SA’s journey to freedom explored in film

Published Jul 18, 2014

Share

WITH this year marking 20 years of freedom and democracy in South Africa, it is expected that this historical milestone will be cele- brated through the arts as well.

We have seen it in a number of stage productions that ran at the National Arts Festival (NAF) held earlier this month in Grahamstown – some of which are now embarking on local seasons.

These include productions like Edmund Mhlongo’s One Among Many – a musical tribute to Chief Albert Luthuli; Bonginkosi Shangase’s Maluju Zulu; 20 Years of Democracy: Photographers’ Perspectives, curated by Eric Miller, was exhibited by ArtsSPACE earlier this year and back to the NAF there were a host of productions that interrogated and celebrated notions of heritage, roots and legacy by way of commemorating this 20 year important occasion.

The Durban International Film Festival, which ends on July 27, is no different. The event has observed the milestone by including a 20 Years of Freedom and Democracy Focus on this year’s programme.

A spread of documentaries, from South Africa and overseas, will be screened. These include productions that celebrate, explore and interrogate the evolution of democracy in the country.

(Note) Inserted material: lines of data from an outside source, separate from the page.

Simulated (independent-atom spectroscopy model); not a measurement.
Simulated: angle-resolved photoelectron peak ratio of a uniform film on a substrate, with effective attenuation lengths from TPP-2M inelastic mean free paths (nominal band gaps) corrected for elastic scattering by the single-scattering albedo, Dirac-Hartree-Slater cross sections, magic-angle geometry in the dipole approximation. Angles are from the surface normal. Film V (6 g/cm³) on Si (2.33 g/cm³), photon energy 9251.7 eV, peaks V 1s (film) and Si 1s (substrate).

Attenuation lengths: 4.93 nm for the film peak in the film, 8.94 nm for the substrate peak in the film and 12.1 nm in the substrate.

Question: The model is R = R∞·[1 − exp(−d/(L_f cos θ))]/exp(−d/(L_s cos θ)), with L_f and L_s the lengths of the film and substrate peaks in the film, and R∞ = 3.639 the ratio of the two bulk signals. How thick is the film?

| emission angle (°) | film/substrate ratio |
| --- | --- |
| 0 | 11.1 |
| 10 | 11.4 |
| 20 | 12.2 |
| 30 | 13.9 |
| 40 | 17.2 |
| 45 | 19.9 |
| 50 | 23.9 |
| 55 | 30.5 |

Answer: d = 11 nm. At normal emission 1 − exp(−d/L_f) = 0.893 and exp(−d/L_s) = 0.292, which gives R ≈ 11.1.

Tonight was able to preview two such doccies which, in hindsight, turned out to be a good example of how varied this special focus programme is.

Here’s a glance at the two productions, which are worth catching.

 

• FATHERLAND: directed by Tarryn Crossman, this controversial and intimate documentary relates the experiences of a group of young Afrikaans boys who spend a few weeks in a kommandokorps boot camp, fashioned on the apartheid era National Defence Force military training camp.

The boys’ families send them off to the camp partly to experience what their father’s experienced during the years of conscription and partly for “discipline and defence” training. It’s not long into the training before the true motive for the camp is revealed, when the camp leaders begin to try to “desensitise” the boys from the “rainbow nation propaganda” they are “fed” in school and on tv.

As the boys work through their training, viewers journey with them as they navigate what they are taught against the backdrop of their lives at home: some more entrenched in an anti-black sentiment, others more liberal in their thinking and wanting to hold on more to the heritage part of this training than the hate, and some really torn apart by life and finding comfort in the one thing they know – their heritage.

I must admit that this documentary has left me scatterbrained in terms of where I stand on such issues.

I partly sat in disbelief as I watched a group of teenagers, in this day and age, being fed hate through what is essentially a “black threat” sentiment.

On the other hand, during the one-on-one’s with these boys – when their sincerest thoughts and understanding of the world they live in, and their fears surface – you get a deeper insight into the underlying factors in people’s lives that either push them in one direction or another.

And at the same time, as warped as this may be, these boys and their families are entitled to protect their heritage in the context of the freedoms we have in this country like that of choice, belief and association.

One thing I am certain of is that I am grateful for documentaries like these that not only open our eyes to the different communities that make up South Africa, but that they are done in a constructive manner. You walk away feeling a sense of disappointment, but hope at the same time.

Fatherland is a holistic experience of a particular community of Afrikaners in South Africa, it does not represent the opinion of all Afrikaners.

 

• SOFT VENGEANCE: ALBIE SACHS AND THE NEW SOUTH AFRICA: Albie Sachs – lawyer, writer, art enthusiast and freedom fighter – is a remarkable human being, that much is known. But what this documentary offers is a journey through apartheid and post- apartheid South Africa, hinged on Sachs’s life and, in particular, as a freedom fighter and advocate for peace in the country.

From his youth as a 17-year-old with a strong, natural desire to fight for the freedom of black South Africans, the viewer journeys with Sachs through to his days as a freedom fighter, his life in exile and his attack while in exile, to his contributions to the foundations of what we today enjoy in the Constitution and Bill of Rights and to his continued pursuit of freedom, equality and reconciliation post-apartheid.

A highly insightful documentary, not only on the man himself, but also on South Africa before and after apartheid.

And that’s where we’ll leave it, as Tonight’s Therese Owen has interviewed Sachs about the documentary. Keep an eye out for the interview in the main section of the paper.

 

• Fatherland screens tomorrow at the UKZN Elizabeth Sneddon Theatre and on Monday at the Southern Sun Elangeni Hotel. More details on DIFF at www.durbanfilmfest.co.za.